Our mission for day 2 of Dashboard Week is to create the application viz for the next cohort DSAU7 in one day (applicants have 2 weeks). The dataset is on UFC. I found it particularly challenging to do in one day because I didn’t know anything about UFC and the dataset was very large with many fields. After some serious studies/research on UFC, I decided to go from the angle of how Male and Female Fighters differ in their winning traits & strategies. Below I’ve outlined my process of creating this viz (link to viz). It’s broken down into 3 parts: (1) Research, Cleaning & Transforming the data (2) Investigation (3) Visualisation. My actual process is more of an iterative approach rather than linear but for the sake of this article, I’d write it linearly.
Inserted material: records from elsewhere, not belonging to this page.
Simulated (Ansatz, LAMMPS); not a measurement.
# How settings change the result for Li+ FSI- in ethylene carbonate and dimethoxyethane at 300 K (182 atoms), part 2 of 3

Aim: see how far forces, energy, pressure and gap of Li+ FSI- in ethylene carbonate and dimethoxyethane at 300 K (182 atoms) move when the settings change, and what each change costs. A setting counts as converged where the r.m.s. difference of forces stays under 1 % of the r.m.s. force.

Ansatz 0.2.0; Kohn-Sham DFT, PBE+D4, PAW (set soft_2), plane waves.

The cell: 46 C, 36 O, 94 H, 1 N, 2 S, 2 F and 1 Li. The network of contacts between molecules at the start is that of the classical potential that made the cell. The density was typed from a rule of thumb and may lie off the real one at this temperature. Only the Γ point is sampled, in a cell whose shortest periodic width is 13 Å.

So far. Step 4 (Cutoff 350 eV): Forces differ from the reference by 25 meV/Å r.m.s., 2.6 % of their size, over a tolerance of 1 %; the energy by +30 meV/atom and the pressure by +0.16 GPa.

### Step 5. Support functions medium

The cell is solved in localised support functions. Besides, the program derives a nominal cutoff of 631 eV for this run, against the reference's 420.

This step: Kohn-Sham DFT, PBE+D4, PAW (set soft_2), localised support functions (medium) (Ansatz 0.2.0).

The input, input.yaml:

Research, cleaning & transforming the data
This step was by far the most difficult part. The dataset on Kaggle was intended for predictive modelling so it has quite a number of features. Many of them are full of nulls. I took quite some time to read through the data dictionary, understand what each field means, and even researched on different match outcomes and finishing techniques. In terms of cleaning and transforming the data, I have 2 major workflows
(1) Basic cleaning & removing fields with lots of nulls
The initial dataset has 85 fields. I chose to remove clearly irrelevant fields and fields that have more than 80% nulls. To do this, I transposed the data into tall form, count null and non-null for each field using summarize tool, and finally calculate % Null using the formula tool. Once I found which fields have more than 80% nulls, I added an * using Find & Replace and remove any rows that contain an * in the Value Name.
(2) Transform & Add new features
This was the process that took up most of my time. Since I decided to do a fighter analysis, it’s better for each row to be a fighter. The current dataset has each row as a match. Using a hint from our coach, Craig, I split them into 2 streams, one for blue and one for red, then union them back so that I have 2 rows for each match (one row for each of the 2 fighters). There are other measures such as the difference in attributes (e.g age, height, etc). The dataset uses the difference between Blue & Red (Blue – Red). However, since my analysis is on the winning strategy, I decided to convert it into the difference between winner & loser (winner – loser) instead. I used multi-field formula to convert existing differences and multi-row formula to create new difference calculations.
Since the focus of my dashboard is on the winning strategy, I used Pearson Correlation tool to see which field has a high correlation with winning. I split the data into 2 streams, one for male and another one for female before using Pearson Correlation. I also imputed nulls with the average as person correlation doesn’t work with fields that contain nulls. My workflow looks like this.
The results are different for male and female fighters. From the results, I chose several attributes that have correlations for further analysis. Unsurprising, odds & ev (profits per 100 credits bets) have a high correlation. However, since these are not exactly a player’s trait I decided to exclude them from my analysis. There are fields that measure similar attributes such as “# wins” and “# of KO wins” and may have high covariance so I only included one. Unfortunately, I didn’t have time to look at covariance. I chose weight, total rounds, age, current_win_streak, takedown accuracy, # strike per minutes, reach and height for visualization.
Visualisation was quite difficult as most of the charts would be some form of bar charts. After some consideration I decided to make dumbbell charts to show the gap between male and female for measures. For categorical variables (such as finishing techniques and age group), I used butterfly chart.
As I wrote in my dashboard, there are different winning techniques/traits for male and female fighters. I expected techniques that require strength would have a higher proportion of male fighters (such as punches) whereas it may be the reverse for lock. The distribution of age group are similar for both gender. In terms of measures, I need to add some extra features into my dashboard to have a better picture. Currently, it only shows the difference between winner and losers for each gender. For improvement in the future, I plan to add a chart inside a tooltip to show the rank (of pearson correlation) between male & female.